If Minnesota’s two nuclear power plants stay in operation through that date, she noted, Minnesota will still need to expand its wind and solar power capacity from 31 percent to 88 percent of the state’s total demand— which means the state will rely heavily on sources of energy that aren’t always reliable.
Clean, reliable, and cheap
“Everyone wants electricity to be reliable, clean, and cheap,” Jones said, “but coal and gas are not carbon-free, wind and solar are not reliable. Nuclear is reliable and clean, but it’s not cheap.”
Even with advances in large battery storage technology, wind and solar provide unsteady power to the electric grid, said Jones. That leaves nuclear as a steady, if costly, power source capable of reliably meeting Minnesota’s projected electricity needs, she said.
Advances in nuclear power
Jones reviewed advances in nuclear plant design, highlighting the trend toward safe, advanced reactor models and small, more affordable, modular reactors. She also included a review of American nuclear trends with comparisons to the rest of the world.
Jones described the current small modular reactor (SMR) projects underway in the U.S. like the Oklo SMR in Idaho and Ohio, and the TerraPower Natrium SMR in Kemmerer, Wyo. Jones touched on the denial in 2022 of Oklo’s application to build a prototype SMR design at the Idaho National Laboratory.
Oklo is a newcomer to the nuclear engineering industry. The Nuclear Regulatory Commission turned down its application for failure to provide sufficient safety and design details. “These are some of the problems these start-ups with new reactor designs face,” Jones noted.
Barriers to new nuclear
Jones reviewed the hurdles to new nuclear power in Minnesota, which include concerns over safety, the lack of a dedicated disposal site in the U.S., and legislative barriers like the current Minnesota moratorium on new nuclear plants.
Jones touched on nuclear safety issues, putting context to government and industry statistics on deaths and injuries.
“Power industry deaths are nothing compared to deaths by firearms … Looking at just making electricity, coal is the deadliest with over 24 deaths per terawatt-hour, followed by other carbon sources like oil, biomass, and (natural) gas. Nuclear is way down there in comparison, with 0.03 deaths (per terawatt-hour) … but none of these numbers account for fossil fuel’s damage to climate.”
Legislation
Jones also reviewed the current state of legislation around the country regarding nuclear power, including states like Illinois which have rescinded or, like Minnesota, are working on repealing their moratoriums. She presented a list of five bills currently in committee in the Minnesota Legislature that would alter Minnesota’s stance on new nuclear power, ranging from funding studies to straightforward repeal of the moratorium.
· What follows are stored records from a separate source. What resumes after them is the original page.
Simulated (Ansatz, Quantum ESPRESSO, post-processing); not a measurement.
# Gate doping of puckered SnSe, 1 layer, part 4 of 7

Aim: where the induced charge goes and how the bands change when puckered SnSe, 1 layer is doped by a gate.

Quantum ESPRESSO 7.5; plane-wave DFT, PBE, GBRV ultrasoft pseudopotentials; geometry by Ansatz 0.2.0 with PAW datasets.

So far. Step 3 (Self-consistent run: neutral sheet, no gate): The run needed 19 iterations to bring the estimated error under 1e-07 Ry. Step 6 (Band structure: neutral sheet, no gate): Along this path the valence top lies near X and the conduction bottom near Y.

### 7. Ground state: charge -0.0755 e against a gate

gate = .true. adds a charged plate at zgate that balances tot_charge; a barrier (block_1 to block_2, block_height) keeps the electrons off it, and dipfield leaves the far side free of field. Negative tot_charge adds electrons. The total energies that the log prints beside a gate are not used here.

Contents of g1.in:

Hudson Kingston, who was in attendance, pointed out that the Minnesota’s nuclear moratorium may soon disappear because of a renewable energy bill moving in committee right now.
“What’s moving this week is something that where [the bill authors are] saying make it so solar and wind don’t need a certificate of need. But what [the bill] actually says is anything that is carbon free no longer needs a certificate of need. So sneakily, they are getting rid of the nuclear moratorium because nuclear is carbon-free energy,” he said. Kingston is the legal director for the rural environmental advocacy group CURE.
Whether any of the current bill affect Minnesota’s nuclear moratorium will become law remains to be seen.
Jones concluded with her own recommendations, including passing a carbon fee and dividend, abandoning the nuclear moratorium, closing coal and natural gas power plants, building many more renewable energy facilities, keeping the old nuclear plants running, and building small modular reactors on coal power plant sites. The alternative, she said, is either escalating climate change or insufficient electrical power to meet future needs.
Jones’ fact-dense presentation is now available for viewing on the Ely Climate Group’s YouTube channel at www.youtube.com/watch?v=FDuZS3cDr14.